Of course it can which is the precise reason the SNB is traded on a stock exchange and reports gains or losses on its balance sheet. Most every central bank is held accountable by political leadership which means a cb cannot endlessly buy up an asset until it bought up all the supply there is and until there cannot exist a seller anymore. As soon as a cb is getting close to that the charade will be one very visible and trust is completely lost in,ironically, the seller/issuer of such asset, not the cb. It would equate to the seller printing money out of thin air leading to a complete devaluation not just of the currency paid for such asset but of the whole structural system around it. By the way the Fed is light years away from becoming the sole owner of treasury securities. But all that does not keep a central bank away from losing money at precisely the point where a cb holds interest rate sensitive securities and pressure to fight expected inflation picks up then a cb will have to realize a loss on the book because at some point they will need to sell back those asset holdings. Of course they could wait until maturity and lie to themselves and the rest of the world that the 100 they get back buys the same toy it bought 30 years ago.

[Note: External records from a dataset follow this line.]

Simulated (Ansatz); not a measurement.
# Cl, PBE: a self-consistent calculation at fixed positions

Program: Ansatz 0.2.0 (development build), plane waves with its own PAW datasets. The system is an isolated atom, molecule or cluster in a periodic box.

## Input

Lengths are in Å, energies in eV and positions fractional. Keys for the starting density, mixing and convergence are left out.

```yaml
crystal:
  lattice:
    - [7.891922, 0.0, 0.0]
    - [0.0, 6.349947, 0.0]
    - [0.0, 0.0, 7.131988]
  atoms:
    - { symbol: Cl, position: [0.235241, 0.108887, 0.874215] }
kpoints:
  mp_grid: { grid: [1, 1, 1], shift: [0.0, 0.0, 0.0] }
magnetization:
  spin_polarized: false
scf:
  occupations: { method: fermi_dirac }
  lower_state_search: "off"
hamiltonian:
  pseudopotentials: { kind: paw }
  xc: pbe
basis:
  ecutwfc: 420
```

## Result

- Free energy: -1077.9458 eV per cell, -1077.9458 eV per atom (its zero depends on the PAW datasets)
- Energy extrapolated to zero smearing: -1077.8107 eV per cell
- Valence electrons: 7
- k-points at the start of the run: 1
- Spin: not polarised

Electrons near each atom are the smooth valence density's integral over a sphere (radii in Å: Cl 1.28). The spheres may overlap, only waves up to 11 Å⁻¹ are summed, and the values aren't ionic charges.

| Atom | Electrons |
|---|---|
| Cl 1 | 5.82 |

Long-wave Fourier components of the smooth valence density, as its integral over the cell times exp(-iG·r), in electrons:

+1... as a matter of fact, Ben Bernanke recently testified to that effect before congress... In the end, the fed will simply hold the bonds until maturity while simultaneously printing money... Don't worry about the devaluation of the U.S. currency, as there's a universal collusion to print money among the world powers... This is necessary to keep the efficacy of the global market (import/export trades & the viability of each respective nation's economy participating in this ruse)... This is the consummate Insider Trading!!! Walt
We are not talking a destruction of the Fed but certainly can the Fed asset holdings suffer losses, either now directly or at maturity through inflation. Either way. High inflation is a real cost to any economy and there is no way inflation will not significantly pick up when a central bank keeps on printing money on such dimension. Central banks in fact book fx gains and losses almost daily through FX trading operations. Prime Brokerage's largest customers are often central banks at least on the currency side of things.
doh doh doh... the tea-party anti-fed-money-printer group misses the point. The Fed prints because that is by design. Banks don't multiply money (in a significant manner) anymore. They merely intermediary base money. Base money is the new M3. And every century banker (worth his salt) knows that. With interest on reserves in place, combined with what will likely be a continued balance sheet recession / debt deflation cycle for the next decade, there is no risk to all of this fiscal-stimulus-free money printing. Put the new money in peoples' hands (instead of bank excess reserves) and then it becomes a risk.